Indiana's architecture was French Renaissance. The building occupied a splendid position in the State group, facing the north and fronting on two of the main avenues. The dimensions of the Indiana building were 100 by 135 feet.
The building was surrounded by a broad terrace, with balustrade embellished with flowers and pedestals supporting vases with flowers and vines. The approach was through a spacious portico.
Inside, the building sported a post office, custodian's office, lunchroom, and display rooms. The vaulted ceiling contained a rather striking piece of stained glass, and was furnished with heavy leather upholstered furniture. On either side were men's and women's resting rooms in paneled oak, and were luxuriously furnished with rugs, upholstered furniture, and each was furnished with an upright piano.
On the second floor was a large library/reading room, in which were kept on file all the state newspapers and magazines, and all the principal daily papers and monthly magazines.

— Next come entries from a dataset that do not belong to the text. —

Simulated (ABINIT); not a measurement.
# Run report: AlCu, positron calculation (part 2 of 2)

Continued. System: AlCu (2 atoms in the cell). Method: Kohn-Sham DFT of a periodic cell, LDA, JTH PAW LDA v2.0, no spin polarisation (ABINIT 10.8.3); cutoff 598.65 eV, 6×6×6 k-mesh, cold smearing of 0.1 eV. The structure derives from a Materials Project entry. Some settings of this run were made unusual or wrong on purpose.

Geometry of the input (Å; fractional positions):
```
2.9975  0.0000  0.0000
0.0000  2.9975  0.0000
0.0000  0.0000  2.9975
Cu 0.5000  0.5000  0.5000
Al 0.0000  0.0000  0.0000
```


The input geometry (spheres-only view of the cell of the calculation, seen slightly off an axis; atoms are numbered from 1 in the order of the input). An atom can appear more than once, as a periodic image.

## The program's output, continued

At one end of the building was the governor's reception room; at the other, the commissioners' reception room and private office. In connection with this latter was the art and literary department of the State, which contained copies of books by prominent Indiana authors and original manuscripts and drawings.
The electric lighting was a special feature of the building. A multitude of 4-candlepower lamps were used, distributed on the ceiling in pleasant form, that harmonized the decorative plaster panels.
The state made altogether seventeen exhibits in various exhibition
A featured display was an inlaid map of the United States.
It cost 31,500 dollars and was dedicated June 3.